In many ways “Midnight’s Children” and “The Satanic Verses” are autobiographical. The first novel is largely set based on Bombay, his Indian school days and the film-obsessed atmosphere of the city. “The Satanic Verses” is based on his school and college experiences in England and his desperate search for a rationale for the religion of his birth. Having been exposed to the liberal skepticism of present-day Western society, he could not accept the dogmatic assertions of mullahs and maulvis but tried to put himself in the frame of mind of people who were first confronted by the Prophet proclaiming himself Allah’s messenger and the recipient of His words, which would later become the Qur’an and the basis of the Shariat Law (the basic law of Islam). Many Meccans at the time questioned Muhammad’s bona fides ; Rushdie had the audacity to do so in our own day in “The Satanic Verses.” With the questioning of the fundamentals of the Islamic faith, Rushdie threw in the problems of adjusting himself as a colored man in Britain’s less absorbent society.
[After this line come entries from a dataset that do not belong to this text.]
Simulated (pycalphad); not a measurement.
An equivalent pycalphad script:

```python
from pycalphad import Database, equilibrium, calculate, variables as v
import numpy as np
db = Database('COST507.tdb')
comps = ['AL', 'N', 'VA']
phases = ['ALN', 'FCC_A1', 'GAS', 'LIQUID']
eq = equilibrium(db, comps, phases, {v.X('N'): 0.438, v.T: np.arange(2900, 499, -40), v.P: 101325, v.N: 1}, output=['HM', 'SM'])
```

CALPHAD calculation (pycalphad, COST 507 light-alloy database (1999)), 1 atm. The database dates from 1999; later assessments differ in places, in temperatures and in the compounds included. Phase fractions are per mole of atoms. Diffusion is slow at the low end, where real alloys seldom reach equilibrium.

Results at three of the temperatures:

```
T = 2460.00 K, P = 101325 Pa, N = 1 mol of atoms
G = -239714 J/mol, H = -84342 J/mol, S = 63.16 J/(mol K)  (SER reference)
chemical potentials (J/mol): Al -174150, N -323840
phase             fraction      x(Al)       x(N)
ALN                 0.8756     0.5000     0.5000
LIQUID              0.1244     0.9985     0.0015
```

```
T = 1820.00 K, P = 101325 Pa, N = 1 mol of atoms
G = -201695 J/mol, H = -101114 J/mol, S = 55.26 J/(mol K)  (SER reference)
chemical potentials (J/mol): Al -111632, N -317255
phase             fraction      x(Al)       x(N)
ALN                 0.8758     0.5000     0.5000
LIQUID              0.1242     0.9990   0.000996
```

Despite having married an English woman and sired a son through her and despite having been married a second time, to the American novelist Marianne Wiggins, Rushdie had apparently decided not to live in the West. He has had an Indian, a Pakistani and a British passport. Pakistani nationality was virtually forced on him as he happened to be in Karachi in the winter of 1971 when the Indian navy an air force bombed the city in the war of the liberation of Bangladesh. After publication of “Shame,” in which he lampooned both General Zia ul-Haq and the Bhutto family (the two major contenders for power in Pakistan), there was little chance of his being accepted in that country. His only alternative to Britain was India. He admitted this in an interview with a British journalist after his return from India where he had been lionized wherever he went. He said: “As one reaches middle age, one needs to cement the connection. It is a country I still feel very close to.” That choice has now been closed to him. He will not be allowed to set foot on Indian soil. A thousand pities because in years to come Indians will acclaim him as a great Indian writer.